What is fascinating about his common-sense tenets of scientific honesty is that today they are forgotten, ignored, corrupted and trampled upon by supposed scientists in all fields playing ‘publish or perish’ and ‘get that grant’. The climate scientists are particularly bad because the stakes in grants, influence and reputation are now so high. When the Climate Council’s CEO Amanda McKenzie talks about “carbon pollution”, why don’t the scientists on her board (Flannery, Hughes, Steffen, Bambrick) correct her and say carbon dioxide (not “carbon”) is a plant food essential to life on earth, not “pollution”? That’s what Feynman surely would want.
There must now be tens of thousands of peer reviewed mainstream studies relying on the output of temperature computer-modelling for the Intergovernmental Panel on Climate Change. Since the 5th IPCC report of 2013, each such study, on Feynman’s honesty test, should include in the preamble that the 5th report noted  that 111 of 114 such model runs over-estimated actual temperatures from 1998-2012 — and they’re still over-estimating for 2012-2016, as demonstrated by John Christy’s satellite graphs provide in Congressional testimony last March.

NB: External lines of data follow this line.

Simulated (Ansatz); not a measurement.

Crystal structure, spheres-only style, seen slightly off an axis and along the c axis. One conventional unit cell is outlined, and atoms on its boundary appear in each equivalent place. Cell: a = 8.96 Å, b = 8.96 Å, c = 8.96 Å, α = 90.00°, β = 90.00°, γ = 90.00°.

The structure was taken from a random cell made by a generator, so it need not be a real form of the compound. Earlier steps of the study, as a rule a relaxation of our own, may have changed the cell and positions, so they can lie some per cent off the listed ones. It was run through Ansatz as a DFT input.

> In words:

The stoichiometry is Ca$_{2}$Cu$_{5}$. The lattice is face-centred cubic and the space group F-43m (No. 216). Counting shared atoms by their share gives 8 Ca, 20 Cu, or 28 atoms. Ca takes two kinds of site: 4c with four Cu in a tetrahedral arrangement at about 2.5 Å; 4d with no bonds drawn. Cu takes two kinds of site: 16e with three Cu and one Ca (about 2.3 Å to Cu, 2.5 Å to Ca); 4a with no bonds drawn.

A minor negative example: a month ago ABC radio, print and TV was running hot with “coastal koala extinction” stories. Koalas are good talent and we all love these cute little beasties. We learn that, according to the most conservative climate modelling, seas will rise lots and lots between now and 2067 and 2117, and this will kill the gum trees that many koala populations feed on – putting them on “a steady downward run to extinction”.
The tale emanates from research done at the Port Macquarie City Council. It doesn’t seem to have made the published science literature but there is an account of it at a national koala conference at Port Macquarie last month. This account makes no mention of the damning 111/114 fail rate of the main IPCC climate models, and thus it violates Feynman’s integrity test.
Another great Feynman-test fail is all this science-y stuff about hottest year ever. Surface based records (that have been ruthlessly adjusted by lowering the early-year temperature data) may show recent hottest years, but the 38-year satellite records don’t – at best the 2016 peak was within the margin of error relative to 2015. How can any honest scientist (on Feynman’s definition) fail to mention the awkward satellite data when assessing hottest years? There was even the case in 2015 where NASA put out a press release saying that 2014 was the hottest year since 1880. But within days it had to own up that because of data margins of error, there was only a 38% chance that its ‘hottest year’ tale was valid. Would Feynman say that NASA has scientific integrity? No, I don’t think so.
In my reading on climate over the past decade, I’ve never seen Feynman’s prescription about honest science referred to in mainstream climate literature. It’s easy to imagine why.
Tony Thomas’s book of essays, That’s Debatable – 60 years in print is available here
 Chapter 9, text box 9.2, page 769. And why was this crucial information not included in the all-important Summary for Policy-Makers?
 Another Feynman-style koala check not mentioned would be the nearest tide gauges, to see how much these seas have risen to date. Port Macquarie gauges only go back 30 years and show a 7.8cm rise, i.e. if extrapolated, about one foot per century. Fort Denison in Sydney Harbor shows a mere 6.5cm per century rise based on 128 years of data.
 On checking, I find he’d already written off NASA management as scientific frauds. “NASA managers claimed that there was a 1 in 100,000 chance of a catastrophic failure aboard the [Challenger] shuttle, but Feynman discovered that NASA’s own engineers estimated the chance of a catastrophe at closer to 1 in 200. He concluded that NASA management’s estimate of the reliability of the space shuttle was unrealistic, and he was particularly angered that NASA used it to recruit Christa McAuliffe [lost in the explosion] into the Teacher-in-Space program. He warned in his appendix to the commission’s report (which was included only after he threatened not to sign the report), “For a successful technology, reality must take precedence over public relations, for nature cannot be fooled.”